To make MMA work for your newspaper or website, even if you’re working in a local market, local angles are good, but as Raimondi notes, you don’t need them to attract MMA fans. People turn to MMA coverage because they can’t get enough of the stars in the sport, from Ronda Rousey to Conor McGregor. The sport is also constantly a source of analytical news, with rules and regulations changing, and research into the sport and the injuries caused by it evolving. Plus, fans love the pre-fight trash talk and post-fight analysis.

“There is rarely a dull moment and fans are usually tuned in constantly to the goings-on,” Raimondi explains. “There was just an incident where a UFC fighter threw a boomerang at another UFC fighter during a dispute in Australia. He was charged with common assault. You can’t make some of this stuff up. It’s very much a circus atmosphere in this sport.”

The sport is also rife with stories that aren’t being covered by every other MMA beat reporter. “From a strictly journalistic standpoint, MMA is rich with incredible stories,” Raimondi says. “Look past McGregor making a fool of himself at press events and there is a world of human-interest pieces about what makes these warriors tick. What makes a person want to fight in a cage for a living? The UFC heavyweight champion is a full-time fireman in the Cleveland area. The UFC women’s bantamweight champion is an LGBT woman from Brazil. There is no shortage of fascinating angles.”

With UFC fights taking place almost every weekend, the sport allows for 24/7/365 coverage, Raimondi shares. Because of this, there are stories that aren’t being covered and that will be unique to your outlet, regardless of whether you cover MMA regularly or simply want to test out coverage to see how it does in your market.

While Raimondi’s readers at MMAFighting.com typically want longer, more in-depth stories because they’re already rabid, knowledgeable fans, not every story needs to be geared to the fanatics. General interest newspapers and websites can do shorter stories for casual fans, updating them on the latest MMA-celebrity drama, previewing an upcoming fight, or recapping and offering analysis of a recent bout.

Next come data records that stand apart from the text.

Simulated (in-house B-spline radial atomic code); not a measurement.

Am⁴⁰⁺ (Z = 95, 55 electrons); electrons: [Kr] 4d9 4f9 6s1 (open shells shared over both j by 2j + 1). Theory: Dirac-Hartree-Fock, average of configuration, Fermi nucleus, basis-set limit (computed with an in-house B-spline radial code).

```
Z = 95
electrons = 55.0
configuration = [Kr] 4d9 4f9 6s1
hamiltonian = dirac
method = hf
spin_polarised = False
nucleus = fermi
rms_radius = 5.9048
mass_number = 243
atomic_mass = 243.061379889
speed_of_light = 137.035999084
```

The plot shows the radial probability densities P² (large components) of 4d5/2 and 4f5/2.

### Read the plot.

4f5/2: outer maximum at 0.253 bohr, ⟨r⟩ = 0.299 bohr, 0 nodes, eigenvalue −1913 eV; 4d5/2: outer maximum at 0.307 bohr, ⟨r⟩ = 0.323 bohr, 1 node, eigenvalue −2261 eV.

“The first things [new MMA reporters] can do is focus on the big stars like McGregor and Rousey, because there is constant interest in those figures. Then they can branch out to those aforementioned human-interest angles,” Raimondi says. “Work hard and seek out things that no one else is doing. There is a lot of MMA coverage out there, but it isn’t like every stone has been overturned. There are many things that journalists have not tackled yet.”